I've copied a letter below that I always send out to my teams. I would have written a more hip 2007 version, but it's really late and I need to go visit with my mom and dad for the one full day I am with them here in Ms! I want to ask you to read the letter, and either copy and paste it and send it to your teams, or write your own version of it. This is training our teams for unity. This is the body of Christ. The letter is written very simply-remember, some of our kids are 15:), but the ones who've read it have always gotten the point.


 





My prayer for you this summer is that your team will be unified.



Love Alli






Dear Team,

As you are reading this letter, you are getting prepared for the journey of a lifetime! How are you all feeling about that? Excited? A little nervous? Stressed about all that you have to get done before you leave? Thinking about leaving home for more than just a week or two? Pumped to see the Lord use you in ways you never dreamed possible? Maybe a little of all of that! Well, this letter will hopefully help you to feel more prepared. It will also lay out some of the expectations that AIM and your leaders have for you as a team.
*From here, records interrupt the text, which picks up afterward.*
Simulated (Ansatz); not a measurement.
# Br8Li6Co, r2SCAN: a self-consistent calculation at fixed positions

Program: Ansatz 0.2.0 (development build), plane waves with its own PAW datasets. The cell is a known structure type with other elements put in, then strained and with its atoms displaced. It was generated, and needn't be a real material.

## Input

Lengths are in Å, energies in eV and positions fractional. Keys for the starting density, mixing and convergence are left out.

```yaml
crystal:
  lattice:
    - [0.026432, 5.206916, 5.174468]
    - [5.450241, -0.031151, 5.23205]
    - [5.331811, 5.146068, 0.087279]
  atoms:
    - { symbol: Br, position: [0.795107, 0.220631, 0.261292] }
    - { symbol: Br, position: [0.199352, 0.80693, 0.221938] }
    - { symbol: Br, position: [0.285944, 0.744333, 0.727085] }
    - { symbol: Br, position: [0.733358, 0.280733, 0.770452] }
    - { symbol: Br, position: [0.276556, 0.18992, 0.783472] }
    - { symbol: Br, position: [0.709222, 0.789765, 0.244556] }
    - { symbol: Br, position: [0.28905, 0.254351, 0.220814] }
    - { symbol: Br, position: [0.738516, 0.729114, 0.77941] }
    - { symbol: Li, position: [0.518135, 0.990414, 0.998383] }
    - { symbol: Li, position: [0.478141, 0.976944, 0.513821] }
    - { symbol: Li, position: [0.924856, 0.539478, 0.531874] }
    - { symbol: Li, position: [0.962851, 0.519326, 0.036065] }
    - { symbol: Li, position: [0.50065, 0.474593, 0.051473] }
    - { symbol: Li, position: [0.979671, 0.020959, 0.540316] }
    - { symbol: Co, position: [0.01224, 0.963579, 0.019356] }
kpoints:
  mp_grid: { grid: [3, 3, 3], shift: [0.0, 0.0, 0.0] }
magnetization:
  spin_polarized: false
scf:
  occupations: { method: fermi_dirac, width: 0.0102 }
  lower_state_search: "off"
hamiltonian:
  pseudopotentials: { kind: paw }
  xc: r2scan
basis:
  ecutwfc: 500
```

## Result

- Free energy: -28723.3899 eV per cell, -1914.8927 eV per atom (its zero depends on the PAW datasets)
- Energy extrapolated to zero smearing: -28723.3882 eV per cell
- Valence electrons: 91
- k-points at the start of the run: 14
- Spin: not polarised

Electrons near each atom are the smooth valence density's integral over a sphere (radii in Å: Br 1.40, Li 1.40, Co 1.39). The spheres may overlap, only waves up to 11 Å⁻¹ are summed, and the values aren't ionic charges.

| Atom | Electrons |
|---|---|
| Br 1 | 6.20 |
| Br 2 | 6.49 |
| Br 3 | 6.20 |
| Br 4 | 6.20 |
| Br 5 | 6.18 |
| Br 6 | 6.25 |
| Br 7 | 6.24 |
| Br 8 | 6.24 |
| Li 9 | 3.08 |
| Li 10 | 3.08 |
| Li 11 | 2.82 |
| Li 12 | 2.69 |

This letter is fondly entitled "The Unity Letter". This is the singularly most important letter you will get from us. Please read it carefully, as it will greatly affect the outcome of our time together.



"I, therefore, the prisoner of the Lord, beseech you to walk worthy of the calling with which you were called, with all lowliness and gentleness, with longsuffering, bearing with one another in love, endeavoring to keep the unity of the Spirit in the bond of peace." -
 Ephesians 4:1-3

"Let no corrupt word proceed out of your mouth, but what is good for necessary edification, that it may impart grace to the hearers." - Ephesians 4:29




Many of you have gone on mission trips before, or gone to college. You have lived in communion with other people for some time. We all grew up in families, whether large or small. But how many of you have lived twenty-four hours a day with people for seventy to ninety straight days? When I say "lived", I mean ate with them, slept next to them, used the bathroom next to them, everything! LIVED! This mission trip is not the place to come to SPEND TIME ALONE! You will be with people 24/7, and your patience will be tested in ways you never imagined! You will have one hour a day for your personal quiet time with God, but even that will often be done with one of your teammates sitting near you. You will often be sleeping together in one room, and will spend countless hours together in the van. Are you ready?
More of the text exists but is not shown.